Africa Science Week will be held in over 35 countries this year. We will use interactive science activities as well as industry-scientist meetups, to put a human face on scientists and the important work they do in our countries. This program is led by our local STEM champions, NEF Ambassadors, young scientists, technologists and entrepreneurs, making every science week unique and contextually grounded.
We need to improve awareness about the way in which IP rights can add value to innovation and creativity and foster business growth.
Finally, to make important scientific work accessible, we run an online magazine, Scientific African Magazine, which makes research published in our journal, Scientific African, understandable for policymakers and the public. The articles are written by science journalists who are gifted in simplifying the very complex.

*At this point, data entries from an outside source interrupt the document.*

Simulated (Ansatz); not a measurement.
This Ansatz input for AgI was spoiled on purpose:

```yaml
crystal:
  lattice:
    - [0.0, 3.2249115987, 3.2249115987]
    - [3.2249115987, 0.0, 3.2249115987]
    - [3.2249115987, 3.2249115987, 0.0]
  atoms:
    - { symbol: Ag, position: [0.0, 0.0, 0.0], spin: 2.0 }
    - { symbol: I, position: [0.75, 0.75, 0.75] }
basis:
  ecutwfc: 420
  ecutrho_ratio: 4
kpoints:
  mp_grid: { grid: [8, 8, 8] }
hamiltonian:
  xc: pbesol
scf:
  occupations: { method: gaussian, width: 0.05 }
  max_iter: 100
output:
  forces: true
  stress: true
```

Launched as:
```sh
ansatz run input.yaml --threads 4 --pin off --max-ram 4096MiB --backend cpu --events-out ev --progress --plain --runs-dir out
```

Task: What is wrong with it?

Working together and better
Our work in developing the innovation framework has shown us a number of things. First, it has underlined how critically important it is for actors across value chains to work together to identify barriers and opportunities and to find ways to address these in a collaborative way. Second, we learned the importance of looking at innovative financing mechanisms to address funding needs. Third, it is clear that Africa will not catch up if we do not create our own technology. We need researchers, engineers and other technical talent. Our talent requirements for today and tomorrow’s industries need to be mapped out and resources need to be secured in a systematic way to reach talent targets. For years, African scientists and researchers have been involved in leading labs and research institutions all over the world, conducting breakthrough research in many strategic fields including aerospace, cybersecurity, semiconductors, health and more. We need to create an environment for such innovation to happen in Africa. Fourth, we need a clear plan to leverage IP and promote greater use of the IP system. And fifth, we need to win over African citizens to the importance of science for development. This is critically important. We need to promote broader understanding of why large investments are needed in these areas and how each and every African can be part of the continent’s scientific and technological renaissance. This, and strong political commitment, will take Africa to new heights.